Unified-DB-2: Apple Silicon Unified Memory for GPU-Accelerated Analytics

Does Apple Silicon's unified memory architecture eliminate the CPU-to-GPU data transfer bottleneck that plagues GPU-accelerated database analytics?

This project benchmarks six TPC-H analytical queries across three execution engines -- DuckDB (optimized SQL), NumPy (CPU kernels), and MLX (GPU kernels) -- on an Apple M4 to quantify the real-world impact of unified memory on analytical query performance. It also includes an optional GPU-favorable showcase query (QX) for stress-testing scan + arithmetic + high-cardinality grouped aggregation.

Motivation

GPU-accelerated databases (BlazingSQL, HeavyDB, Crystal) promise order-of-magnitude speedups for analytical workloads, but a fundamental bottleneck limits their effectiveness: the PCIe bus.

On discrete GPU systems, data must be explicitly transferred from host RAM to GPU VRAM before compute can begin:

For scan-heavy analytical queries processing hundreds of megabytes to gigabytes of columnar data, this transfer overhead can dominate total execution time -- often exceeding the GPU compute time itself.

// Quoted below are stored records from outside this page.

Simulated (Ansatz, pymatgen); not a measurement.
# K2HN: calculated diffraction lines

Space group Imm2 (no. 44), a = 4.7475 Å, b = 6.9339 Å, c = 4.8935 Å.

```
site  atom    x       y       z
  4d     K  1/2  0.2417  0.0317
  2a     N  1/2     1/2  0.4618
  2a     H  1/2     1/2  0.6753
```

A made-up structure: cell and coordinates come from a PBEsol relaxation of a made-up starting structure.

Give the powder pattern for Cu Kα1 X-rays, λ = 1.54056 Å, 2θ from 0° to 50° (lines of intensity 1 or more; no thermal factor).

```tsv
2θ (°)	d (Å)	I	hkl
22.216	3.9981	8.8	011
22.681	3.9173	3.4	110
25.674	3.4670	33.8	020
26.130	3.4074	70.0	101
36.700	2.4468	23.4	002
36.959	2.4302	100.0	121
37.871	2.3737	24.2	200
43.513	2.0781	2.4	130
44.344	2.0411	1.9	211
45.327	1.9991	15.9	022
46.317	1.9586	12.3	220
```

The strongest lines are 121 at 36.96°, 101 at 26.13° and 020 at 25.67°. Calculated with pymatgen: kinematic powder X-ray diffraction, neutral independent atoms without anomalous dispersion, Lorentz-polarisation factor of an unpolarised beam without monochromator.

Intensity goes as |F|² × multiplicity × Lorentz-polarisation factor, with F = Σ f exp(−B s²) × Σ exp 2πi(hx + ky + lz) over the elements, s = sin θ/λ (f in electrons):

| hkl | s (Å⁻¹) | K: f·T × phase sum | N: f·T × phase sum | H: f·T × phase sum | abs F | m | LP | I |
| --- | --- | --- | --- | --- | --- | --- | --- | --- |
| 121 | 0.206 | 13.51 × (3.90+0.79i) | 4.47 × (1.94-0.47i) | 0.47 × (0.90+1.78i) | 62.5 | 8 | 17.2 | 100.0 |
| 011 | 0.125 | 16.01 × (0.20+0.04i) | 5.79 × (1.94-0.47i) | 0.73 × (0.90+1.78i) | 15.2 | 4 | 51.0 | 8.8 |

Apple Silicon's unified memory architecture eliminates this bus entirely. CPU and GPU cores share a single physical memory pool at 120 GB/s bandwidth. There is no device-to-device copy; the GPU reads from the same memory addresses to the CPU wrote to. The question is: how much does this actually matter in practice?

Key Findings

Results from benchmarking on Apple M4 (10 GPU cores, 16 GB RAM, 120 GB/s unified memory):

MLX GPU vs NumPy CPU (same algorithms, fair comparison):

At SF1 (~6M lineitem rows), MLX GPU kernels outperform equivalent NumPy CPU kernels on compute-heavy queries. At SF10 (~60M rows), the GPU advantage grows for aggregation-heavy queries but join-heavy queries show diminishing returns due to gather/scatter overhead of sparse index lookups on GPU.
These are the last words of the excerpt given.